MVN and MVP are very useful instructions, but they have a few limitations. First, they cannot span banks (i.e. they wrap at bank boundaries). Second, the source and destination banks are immediate data, meaning that if the instruction is in ROM, then the source and destination banks must be known at assemble (or compile) time. Third, they can only move at most 64k bytes of data. However, moving more than 64k bytes of data should be generally be avoided if at all possible, because it is so time consuming.
The routines below address these limitations.
Without self-modifying code
FROM and TO must be on the direct page, but SIZEL and SIZEH do not need to be on the direct page, nor do they need to be consecutive memory locations.

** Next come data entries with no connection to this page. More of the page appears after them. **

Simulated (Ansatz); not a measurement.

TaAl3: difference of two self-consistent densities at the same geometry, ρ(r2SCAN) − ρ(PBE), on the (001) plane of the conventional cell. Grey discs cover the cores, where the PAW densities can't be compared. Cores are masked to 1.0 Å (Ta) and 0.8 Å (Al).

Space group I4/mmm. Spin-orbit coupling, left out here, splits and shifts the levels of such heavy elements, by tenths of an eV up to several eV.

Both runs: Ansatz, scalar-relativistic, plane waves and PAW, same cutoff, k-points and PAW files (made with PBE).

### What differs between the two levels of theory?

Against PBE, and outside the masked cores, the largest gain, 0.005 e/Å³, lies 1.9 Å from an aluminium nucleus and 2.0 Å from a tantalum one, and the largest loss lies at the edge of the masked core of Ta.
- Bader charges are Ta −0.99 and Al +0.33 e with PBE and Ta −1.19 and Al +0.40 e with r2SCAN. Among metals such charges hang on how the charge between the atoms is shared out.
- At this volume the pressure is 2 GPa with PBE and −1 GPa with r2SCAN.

When SIZE is zero, no bytes are moved.
- Input:
- FROM = source start address
- TO = destination start address
- SIZE = number of bytes to move
MOVEDOWN PHP
SEP #$10
LDY #$00
LDX SIZEH
REP #$30
BEQ MD2
MD1 LDA [FROM],Y
STA [TO],Y
INY
INY
BNE MD1
SEP #$20
INC FROM+2
INC TO+2
REP #$20
DEX
BNE MD1
MD2 LDA SIZEL
LSR
BEQ MD4
TAX
MD3 LDA [FROM],Y
STA [TO],Y
INY
INY
DEX
BNE MD3
MD4 BCC MD5
SEP #$20
LDA [FROM],Y
STA [TO],Y
MD5 PLP
- Input:
- FROM = source end address
- TO = destination end address
- SIZE = number of bytes to move
MOVEUP PHP
SEP #$10
LDY #$00
LDX SIZEH
REP #$30
BEQ MU3
MU1 SEP #$20
DEC FROM+2
DEC TO+2
REP #$20
MU2 DEY
LDA [FROM],Y
STA [TO],Y
DEY
BNE MU2
DEX
BNE MU1
MU3 LDA SIZEL
LSR
BEQ MU5
TAX
SEP #$20
DEC FROM+2
DEC TO+2
REP #$20
MU4 DEY
LDA [FROM],Y
STA [TO],Y
DEY
DEX
BNE MU4
MU5 BCC MU6
SEP #$20
LDA [FROM],Y
STA [TO],Y
MU6 PLP
With self-modifying code
These routines are faster than the non-self-modifying routines (MVN or MVP are only 7 cycles per byte, faster per byte than the loops using [zp],Y addressing), but they use self-modifying code. However, only one instruction is modified (MVN or MVP), so only that instruction needs to be in RAM, and it can be called via a JSR or JSL without significantly affecting performance. Note that for moves of less than 64k bytes, MVN (or MVP) is executed 3 times at most, so a executing JSL-RTL pair 3 times is only 42 additional cycles (total, not per byte). For moves of more than 64k bytes the MVN instruction will be far more time consuming than the JSR-RTS (or JSL-RTL) pair.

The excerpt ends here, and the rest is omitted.